Data Science Projects: Here’s How LONG they Take!


female engineer working on laptop

This post may contain paid links to my personal recommendations that help to support the site!

I still remember when I first had the idea to start a data science project of my own and my first thought was: How long would a data science project take me? I’ve done the research and found the answer. Here’s a summary:

It will take between 2 weeks to 6 months to complete a typical data science project. The project length can vary largely based on the data volume, processing time, and project team size. Therefore, the duration of data science projects may vary according to the resources and needs of the project.

Data science projects usually involve several stages that vary in duration depending on several factors. These factors can typically shorten or lengthen the project overall. Let’s have a look at each stage and how long each of them may take.

What are the Stages of a Data Science Project and How Long Do They Take?

Stage 1. Data Collection

working pattern internet abstract

To begin with any data science project, you would have to start collecting some data from various data sources. I’d say that this can potentially be the longest yet most crucial step of your data science project. Because what’s data science without data, right?

Why would the collection take long? That’s because this stage requires a strong understanding of databases and how your data is stored. Depending on the databases you work with, you can be working with flat text files like CSV (Comma Separated Value) files and Microsoft Excel files to relational databases in MySQL. Other common data sources include non-relational MongoDB as well as Web APIs.

These databases require knowledge of a varied data stack, which can be a problem when starting your first data science project. At this stage, data blending and joining through Structure Query Language (SQL) is common. Depending on the skill level of SQL, this process may stretch the duration of your data science project.

Additionally, if the datasets are large (tens of millions of rows), then the process of gathering data might be extended.

Time Required: 2 Weeks OR 20% of your project timeline

Stage 2. Data Cleaning

person in blue denim jeans and black shoes standing on red and blue kick scooter

The next step in your data science project is to process the data by ensuring that it is clean. And by clean, I mean that data must be of consistent formats, free from duplicate records, free from missing values, and placed in a structured form. Who doesn’t like it when things are clean and tidy? Ok, some may enjoy organized messes but please remember the number one rule of data science.

“Garbage In, Garbage Out”

Every successful data scientist

This process of tidying data can be very time-consuming, so expect most of your time to be spent doing work during this period. Messy data can really affect how long your data science project may last. This is likely due to the noise from the combination of multiple disparate data sources.

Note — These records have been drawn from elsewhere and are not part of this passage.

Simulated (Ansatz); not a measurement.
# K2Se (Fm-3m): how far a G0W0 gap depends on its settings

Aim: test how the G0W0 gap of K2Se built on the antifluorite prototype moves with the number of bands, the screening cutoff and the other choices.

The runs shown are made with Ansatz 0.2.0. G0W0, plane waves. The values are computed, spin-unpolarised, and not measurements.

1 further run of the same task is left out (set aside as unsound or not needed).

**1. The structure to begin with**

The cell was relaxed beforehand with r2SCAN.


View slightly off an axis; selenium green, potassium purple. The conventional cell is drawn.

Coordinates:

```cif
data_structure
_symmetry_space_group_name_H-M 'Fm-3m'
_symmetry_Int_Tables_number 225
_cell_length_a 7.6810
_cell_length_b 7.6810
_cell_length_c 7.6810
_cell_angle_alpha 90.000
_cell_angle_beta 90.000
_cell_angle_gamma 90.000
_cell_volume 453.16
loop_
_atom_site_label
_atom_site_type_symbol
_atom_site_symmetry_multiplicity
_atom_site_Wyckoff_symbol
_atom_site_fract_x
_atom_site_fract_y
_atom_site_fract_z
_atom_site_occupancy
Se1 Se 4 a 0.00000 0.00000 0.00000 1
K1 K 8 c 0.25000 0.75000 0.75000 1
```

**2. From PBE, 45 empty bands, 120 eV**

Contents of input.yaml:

Despite taking up the longest duration of your project, this essential stage is what would make your project an impactful one that can bring true insight from your models later on.

As this stage requires quite a hefty amount of technical skills, I would say that this process of cleaning may easily take up half of your project time.

Time Required: 5 Weeks OR 50% of your project timeline

Stage 3. Data Exploration

By this stage, all your data should be clean and tidy except that it is not quite ready for interpretation as of yet. This is where the science in data science comes from. Through the exploration of data, we can uncover useful trends that can lead to a hypothesis to be tested against.

Exploration should consume much lesser time than before, with simple descriptive analysis and visualizations from common packages such as ggplot2 or Matplotlib. This can be enhanced through the use of Business Intelligence (BI) tools like Tableau and Microsoft Power BI to give quick analysis and detection of trends. Therefore, you should expect a much shorter period of time for your data exploration.

Time Required: 1.5 Weeks OR 15% of your project timeline

Stage 4. Data Modeling

This is the stage most people come to data science for. This is where some may say that math can become magic! The first step in this stage is to select all of the features (or data points) you actually need to start building your data science model.

This process of feature selection may be the longest part of this stage.

Once you are done with the selection, a model is typically trained on a training dataset. This model then makes predictions based on the model you have built.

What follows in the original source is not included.